You are viewing a plain text version of this content. The canonical link for it is here.
Posted to dev@pig.apache.org by Jonathan Coveney <jc...@gmail.com> on 2012/06/21 20:29:16 UTC
Possible bug in replicated join?
Am posting before making a ticket just to make sure I'm not doing something
stupid or missing something obvious.
$ cat data
1
2
3
4
5
a = load 'data' as (x:int);
b = foreach a generate TOTUPLE(x);
c = load 'data' as (x:int);
d = foreach c generate TOTUPLE(x);
e = join b by $0, d by $0;
dump e;
((1),(1))
((2),(2))
((3),(3))
((4),(4))
((5),(5))
ok....
but
f = join b by $0, d by $0 using 'replicated';
dump f;
(1,1)
(2,2)
(3,3)
(4,4)
(5,5)
!!!!
Re: Possible bug in replicated join?
Posted by Thejas Nair <th...@hortonworks.com>.

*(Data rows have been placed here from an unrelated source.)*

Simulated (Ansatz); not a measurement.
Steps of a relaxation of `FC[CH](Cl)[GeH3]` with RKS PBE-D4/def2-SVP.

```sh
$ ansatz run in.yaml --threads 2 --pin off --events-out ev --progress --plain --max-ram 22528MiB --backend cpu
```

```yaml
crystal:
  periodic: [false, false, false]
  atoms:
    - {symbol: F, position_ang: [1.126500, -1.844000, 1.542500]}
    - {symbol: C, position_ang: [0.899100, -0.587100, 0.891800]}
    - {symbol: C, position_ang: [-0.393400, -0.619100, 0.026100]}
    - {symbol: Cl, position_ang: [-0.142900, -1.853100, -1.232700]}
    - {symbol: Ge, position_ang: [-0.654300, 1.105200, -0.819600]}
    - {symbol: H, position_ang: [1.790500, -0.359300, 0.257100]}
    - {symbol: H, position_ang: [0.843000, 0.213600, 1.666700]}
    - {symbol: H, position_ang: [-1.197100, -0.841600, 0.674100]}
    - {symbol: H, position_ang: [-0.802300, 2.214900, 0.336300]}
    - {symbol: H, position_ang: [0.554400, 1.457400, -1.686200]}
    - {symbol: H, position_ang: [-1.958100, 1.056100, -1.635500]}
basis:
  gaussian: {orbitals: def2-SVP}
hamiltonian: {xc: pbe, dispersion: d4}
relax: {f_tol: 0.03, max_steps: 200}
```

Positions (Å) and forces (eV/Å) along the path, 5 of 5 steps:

That certainly looks like a bug. The replicated join should not flatten
the tuple.
I didn't actually know that pig supported doing joins on tuples (i guess
it does not allow that on maps and bags).
-Thejas
On 6/21/12 11:29 AM, Jonathan Coveney wrote:
> Am posting before making a ticket just to make sure I'm not doing something
> stupid or missing something obvious.
>
>
> $ cat data
>
> 1
>
> 2
>
> 3
>
> 4
>
> 5
>
>
> a = load 'data' as (x:int);
>
> b = foreach a generate TOTUPLE(x);
>
>
> c = load 'data' as (x:int);
>
> d = foreach c generate TOTUPLE(x);
>
>
> e = join b by $0, d by $0;
>
> dump e;
>
>
> ((1),(1))
>
> ((2),(2))
>
> ((3),(3))
>
> ((4),(4))
>
> ((5),(5))
>
> ok....
> but
> f = join b by $0, d by $0 using 'replicated';
>
> dump f;
>
>
> (1,1)
>
> (2,2)
>
> (3,3)
>
> (4,4)
>
> (5,5)
>
> !!!!
>